The strategy development phase
If we continue to work together, I will collaborate with your personnel to identify if the system is designed to provide the right signals for analysis. If not, then our first order of business will be to set out a plan to build that functionality into the system. While that’s happening, we will also address what we can reasonably test versus what we wish we could test but we can’t, whether it’s due to data access, instrumentation, or that the industry does not have the knowledge necessary to testing that signal. I will then draft a strategy for testing the system and work with you to finalize it.

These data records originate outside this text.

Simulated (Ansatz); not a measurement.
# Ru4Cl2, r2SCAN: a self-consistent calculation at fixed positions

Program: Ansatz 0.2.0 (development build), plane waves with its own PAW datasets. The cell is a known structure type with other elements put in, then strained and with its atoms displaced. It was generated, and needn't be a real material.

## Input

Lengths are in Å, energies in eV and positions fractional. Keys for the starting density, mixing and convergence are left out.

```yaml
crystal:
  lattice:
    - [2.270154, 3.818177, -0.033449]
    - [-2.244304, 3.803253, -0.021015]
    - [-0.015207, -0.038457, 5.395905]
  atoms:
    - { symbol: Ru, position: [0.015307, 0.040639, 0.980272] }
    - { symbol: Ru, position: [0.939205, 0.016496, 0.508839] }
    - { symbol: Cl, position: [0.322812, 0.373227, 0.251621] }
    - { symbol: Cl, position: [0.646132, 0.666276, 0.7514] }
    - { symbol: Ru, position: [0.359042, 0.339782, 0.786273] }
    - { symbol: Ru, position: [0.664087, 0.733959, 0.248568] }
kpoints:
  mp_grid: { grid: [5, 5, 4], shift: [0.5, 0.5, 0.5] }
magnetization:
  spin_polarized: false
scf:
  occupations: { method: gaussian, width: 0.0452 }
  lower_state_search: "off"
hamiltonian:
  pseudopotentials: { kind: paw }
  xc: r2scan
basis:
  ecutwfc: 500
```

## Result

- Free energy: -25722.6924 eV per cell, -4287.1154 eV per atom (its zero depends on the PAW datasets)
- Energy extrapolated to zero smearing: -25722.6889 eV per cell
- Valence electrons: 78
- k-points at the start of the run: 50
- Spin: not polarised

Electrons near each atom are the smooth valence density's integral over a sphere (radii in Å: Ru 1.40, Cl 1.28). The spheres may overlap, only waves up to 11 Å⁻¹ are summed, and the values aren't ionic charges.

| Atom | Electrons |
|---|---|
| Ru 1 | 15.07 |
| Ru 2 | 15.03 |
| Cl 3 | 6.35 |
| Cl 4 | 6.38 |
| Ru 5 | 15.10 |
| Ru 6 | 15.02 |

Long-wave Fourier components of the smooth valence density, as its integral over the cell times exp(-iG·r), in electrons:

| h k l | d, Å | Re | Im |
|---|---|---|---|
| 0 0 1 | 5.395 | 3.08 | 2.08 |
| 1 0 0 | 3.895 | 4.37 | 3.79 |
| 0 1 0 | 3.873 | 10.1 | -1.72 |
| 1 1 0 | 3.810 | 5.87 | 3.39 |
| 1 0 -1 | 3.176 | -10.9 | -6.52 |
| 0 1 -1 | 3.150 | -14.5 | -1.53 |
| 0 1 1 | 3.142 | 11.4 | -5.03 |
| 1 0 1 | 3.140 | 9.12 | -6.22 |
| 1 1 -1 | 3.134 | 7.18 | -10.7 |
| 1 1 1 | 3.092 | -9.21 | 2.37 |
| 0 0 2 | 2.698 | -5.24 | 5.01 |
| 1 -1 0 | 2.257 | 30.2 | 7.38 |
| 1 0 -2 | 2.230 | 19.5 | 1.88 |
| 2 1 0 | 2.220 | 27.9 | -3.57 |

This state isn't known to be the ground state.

Recommendations and debrief
After the strategy has been developed, I will provide you with a list of prioritized recommendations based upon my finding. We will discuss how you plan to implement them and whether you feel you need to put me on retainer to address questions as they arise.
What’s Included
- System Testing Analysis Report
- A testing strategy document that outlines the plan, goals, and requirements for testing the system
- Recommendations implementing tests and continuous monitoring
- A presentation to your leadership (additional fees for traveling to location)
Pricing
Pricing will be set based on the scope of the project. There is a $20,000 minimum for the full project, plus travel expenses, to ensure I have enough time for all three phases (even for small projects). Larger projects may increase in cost up to $60,000 or higher. System complexity, scale, and the criticality of safety within its usage will factor heavily into the cost structure. No matter the size of the project, you will receive a thorough analysis of your system and the recommendations for how to navigate tradeoffs between safety and value.